The opportuneness control: sounds weird... Or not?!..
The Law on the Local Public Administration of March 18, 2003 has a concept of opportuneness control. It's a kind of administrative control carried out over the decisions of the local public authorities by the state central authorities. If you ask me to give you a precise meaning of it I won't be able to do this. I couldn't do this even after I'd read the Law several times.
The art. 77 of the Law provides that in order to assure the realization by the local authorities of their attributes delegated by the State their acts may be modified or revoked within 15 days from the date of adoption on the basis of opportuneness. As I see this statement, the national (the state) authorities may intervene into the activity of the local public administration in any case when they consider the actions of the latter ones inappropriate. And the Law doesn't provide any criteria to determine whether a decision is opportune or not. This actually means that a high official seating in Chisinau may intervene whenever he considers it to be necessary (or whenever he wants to).

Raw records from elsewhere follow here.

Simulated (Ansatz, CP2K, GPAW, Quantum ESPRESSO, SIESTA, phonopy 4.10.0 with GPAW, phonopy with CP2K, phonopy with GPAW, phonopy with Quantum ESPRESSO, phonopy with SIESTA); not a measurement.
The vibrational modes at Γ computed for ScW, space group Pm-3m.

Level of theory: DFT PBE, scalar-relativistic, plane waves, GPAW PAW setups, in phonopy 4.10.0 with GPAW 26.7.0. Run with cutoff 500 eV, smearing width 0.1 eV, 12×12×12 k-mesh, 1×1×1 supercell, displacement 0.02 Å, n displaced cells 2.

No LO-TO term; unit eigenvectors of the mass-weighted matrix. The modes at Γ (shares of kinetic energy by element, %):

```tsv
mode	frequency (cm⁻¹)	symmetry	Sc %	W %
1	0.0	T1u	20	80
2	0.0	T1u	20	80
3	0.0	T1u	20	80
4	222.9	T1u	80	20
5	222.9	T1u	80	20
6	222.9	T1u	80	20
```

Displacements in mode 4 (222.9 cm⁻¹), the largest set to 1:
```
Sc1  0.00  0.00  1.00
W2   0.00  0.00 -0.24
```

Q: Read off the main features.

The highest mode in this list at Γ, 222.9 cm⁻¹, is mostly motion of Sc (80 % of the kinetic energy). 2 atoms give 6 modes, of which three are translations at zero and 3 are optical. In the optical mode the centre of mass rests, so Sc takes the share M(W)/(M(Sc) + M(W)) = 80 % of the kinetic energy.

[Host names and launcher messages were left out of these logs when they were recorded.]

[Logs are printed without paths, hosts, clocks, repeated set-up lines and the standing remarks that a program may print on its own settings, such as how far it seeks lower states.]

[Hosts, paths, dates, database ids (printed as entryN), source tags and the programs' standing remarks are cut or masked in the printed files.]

I understand that Moldova is a unitary state (in the meaning of not a federal one). That means a higher level of power over the local authorities by the central ones. But it is my strong conviction that a clear and strict separation of attributes between the central and local authorities is the only effective way of governing a country. I think only the people of a respective region who vote for their local government must have the right to decide (by voting or other democratic means of expressing their will) whether their elected representatives act opportunely or not...
What I also want again to draw attention to is the vagueness and ambiguity of the opportuneness control as it is provided by the Law on Local Public Administration. There are no certain and clear criteria for intervention provided by the Law. No definite legal ground. But at the same time a local authority is entitled to appeal against the decision of the central authority to the court. So the question that I simply can't answer is how the court is going to decide upon such a claim. We are not a common law country. Our courts have no rights to create law. They must refer to certain legal provisions when taking a decision (smth. like "...according to art. XXX of the Law YYY...", I think you catch the point). So how the court can pronounce a judgment when there are no certain legal provisions to determine whether a local authority's decision is opportune or not? There is no sense in entitling the local authorities with the right that they can't use.
Can anybody explain me this?...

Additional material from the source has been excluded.